Category: Home Loans
Axton Finance wins at Connective’s Level Up Conference
We are very proud to announce that Axton Finance won Connective’s Brokerage of the Year <5 Staff VIC. Thank you to our great team and clients who supported us over the past 12 months.  Contact us here or ring on 03 9939 7576 for all your mortgage and finance requirements.
Reduce your mortgage insurance premium
There is no denying it – mortgage insurance or lenders mortgage insurance (LMI) kind of sucks.
This short article is about ways in which you can avoid mortgage insurance or at very least significantly reduce costs but first a few basic facts:
– It protects the bank not you
– It is a once off premium
– You have to pay it if your loan amount is greater than 80% of the property’s value
– The premium can often be added to the loan meaning you do not need to increase your cash deposit
– Getting a refund if your refinance these days is all but unheard of
– It can be expensive but you knew that right!

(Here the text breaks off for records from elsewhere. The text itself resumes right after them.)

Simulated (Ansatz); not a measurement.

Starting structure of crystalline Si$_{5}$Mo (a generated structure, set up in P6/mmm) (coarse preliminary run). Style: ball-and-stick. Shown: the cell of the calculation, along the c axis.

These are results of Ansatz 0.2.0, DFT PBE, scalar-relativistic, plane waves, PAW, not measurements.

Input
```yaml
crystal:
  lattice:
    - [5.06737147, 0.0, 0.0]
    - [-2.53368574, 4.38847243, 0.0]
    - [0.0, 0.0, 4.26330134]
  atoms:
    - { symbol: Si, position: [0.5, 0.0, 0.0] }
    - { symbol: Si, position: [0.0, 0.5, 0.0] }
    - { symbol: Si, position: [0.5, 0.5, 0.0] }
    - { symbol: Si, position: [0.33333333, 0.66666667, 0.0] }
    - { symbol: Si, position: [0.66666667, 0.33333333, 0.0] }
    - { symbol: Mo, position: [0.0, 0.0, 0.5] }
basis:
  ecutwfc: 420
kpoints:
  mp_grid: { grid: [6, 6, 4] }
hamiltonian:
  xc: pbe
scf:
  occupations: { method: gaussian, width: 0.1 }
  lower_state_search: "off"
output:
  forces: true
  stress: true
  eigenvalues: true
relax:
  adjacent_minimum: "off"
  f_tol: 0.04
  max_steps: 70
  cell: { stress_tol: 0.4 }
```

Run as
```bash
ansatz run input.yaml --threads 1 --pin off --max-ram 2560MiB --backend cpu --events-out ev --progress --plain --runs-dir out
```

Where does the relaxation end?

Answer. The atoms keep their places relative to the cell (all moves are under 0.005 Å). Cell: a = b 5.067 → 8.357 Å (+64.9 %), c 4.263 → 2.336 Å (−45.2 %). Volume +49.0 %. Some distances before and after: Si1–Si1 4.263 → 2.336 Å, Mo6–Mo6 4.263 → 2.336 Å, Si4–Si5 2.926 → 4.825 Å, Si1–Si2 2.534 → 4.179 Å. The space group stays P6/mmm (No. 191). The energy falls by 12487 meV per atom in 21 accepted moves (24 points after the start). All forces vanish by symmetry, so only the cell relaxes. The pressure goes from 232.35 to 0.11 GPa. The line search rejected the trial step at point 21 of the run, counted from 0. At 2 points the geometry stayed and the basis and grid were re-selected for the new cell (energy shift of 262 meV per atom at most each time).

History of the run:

In the long term its often not as expensive as you may first think – especially if you have a strategy of paying off the loan sooner than the approved loan term (which everyone should try and aim for!). Paying one or two percent extra to buy a property sooner with a smaller deposit can often be recouped by paying today’s prices rather than delaying your purchase by a year or more and paying tomorrows prices which could be much more than the cost of the initial premium.
So how do you avoid or at least minimise paying lenders mortgage insurance?
Option One – Reduce your loan to valuation ratio
For almost all circumstances mortgage insurance kicks in once you borrow in excess of 80% of the value of your property. By increasing your deposit or reducing your purchase price you may be able to minimise the cost of the premium. A sure fire way to save money is to keep your lending under 90% of the value of the property – the moment you go above this threshold the cost of the mortgage insurance sky rockets (it can almost double in many instances). Call us to get a quote or tailored explanation of how it might apply based on your scenario.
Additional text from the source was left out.